As everyone knows, Japan is the mother of all gaming – Most of the biggest gaming companies; for example, Sony and Nintendo, hail from that country and most of the games they have produced are now part of gaming legend. Japan not only gave rise to definig console, but also to defining game genres, such as the rise of the rhythm game in Parappa the rapper and later, Dance dance revolution. Not to mention the Role Playing game – Japan still managing to release benchmark games for the international market.

Even in 3D gaming Japan has been at the forefront. Although first person shooter type games such as Halflife and Doom were due to American developers, Japan dominated the 3D isometric platformer market with titles such as Super Mario 64.

Anyway, let me get to the point, through my inane (and no doubt inaccurate) rambling. If Japan can create such beautiful masterpieces of games such as Final Fantasy, how come the anime game industry is dominated by dating sims and ero-games??

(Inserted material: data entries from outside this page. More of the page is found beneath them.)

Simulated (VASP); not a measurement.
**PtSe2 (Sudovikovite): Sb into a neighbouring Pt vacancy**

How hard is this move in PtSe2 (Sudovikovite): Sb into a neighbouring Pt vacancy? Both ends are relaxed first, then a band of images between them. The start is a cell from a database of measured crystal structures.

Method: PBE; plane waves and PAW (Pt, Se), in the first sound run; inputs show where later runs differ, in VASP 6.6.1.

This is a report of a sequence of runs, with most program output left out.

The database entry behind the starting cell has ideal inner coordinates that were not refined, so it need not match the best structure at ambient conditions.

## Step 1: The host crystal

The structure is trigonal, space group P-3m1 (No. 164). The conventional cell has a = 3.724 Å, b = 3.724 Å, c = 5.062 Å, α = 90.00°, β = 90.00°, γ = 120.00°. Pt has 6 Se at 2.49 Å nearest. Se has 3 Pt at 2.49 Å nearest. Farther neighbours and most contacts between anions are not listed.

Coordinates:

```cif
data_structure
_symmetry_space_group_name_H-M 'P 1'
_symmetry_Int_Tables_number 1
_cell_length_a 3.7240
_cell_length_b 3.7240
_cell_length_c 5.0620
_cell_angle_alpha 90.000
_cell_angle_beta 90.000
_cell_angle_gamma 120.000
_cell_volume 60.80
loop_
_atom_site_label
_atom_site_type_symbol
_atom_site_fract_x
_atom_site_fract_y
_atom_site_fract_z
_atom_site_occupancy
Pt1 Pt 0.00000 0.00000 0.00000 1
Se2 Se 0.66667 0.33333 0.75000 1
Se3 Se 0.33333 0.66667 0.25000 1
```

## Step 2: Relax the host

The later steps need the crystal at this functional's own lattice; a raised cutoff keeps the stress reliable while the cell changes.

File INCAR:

Surely fans of anime are, if anything as likely to want to play as their favourite anime character in a 3D platformer, or RPG, for example, rather than a plain old visual novel, with very little actual gameplay – You might as well start releasing more manga ^_^. I know that the number one explanation for this is that “3D platformers and RPGs cost so much more to make than a dating sim with no moving pictures and text only”, and up till recently, I fully supported that view.

However, reading the blog of the Negima game changed my mind.

The Negima project is undoubtedly backed by huge amounts of money. Akamatsu is probably one of the most famous mangaka, not only in Japan, but all over the world, therefore the money backing this project must be stupendous. However, the second Negima game just takes the biscuit. If you have enough money to make a lame mini-game based fanservice beach game in 3D, then surely you have enough money to make a full 3D adventure? Even a short one would satisfy me. Or even a 3D battle game of some variety – I’m sure that wouldn’t have taken much development.

This rant comes even fuller force after reading about the doujin group (Tasogare Frontier and 07th Expansion) who produced the visual novel for Higurashi no naku koro ni (The anime of which I am greatly enjoying at the moment). As I read about recently, the same circle has recently released a demo for Higurashi daybreak.

Now if even a doujin circle not backed by hundreds of thousands of yen can make such a great looking game, then where does the Japanese game industry stand?

My second question is an obvious one: why is it that the Japanese anime industry and Japanese game industry have rarely joined forces to produce good games based on anime. The only games that come to mind are several based on Sailor Moon and other “vintage” anime (which were far from good), but recently, very very few at all. Have the anime and game industry fallen out for some reason?

All I can hope for is that some day, otaku like me will be able to purchase quality action and adventure games based on the anime we love.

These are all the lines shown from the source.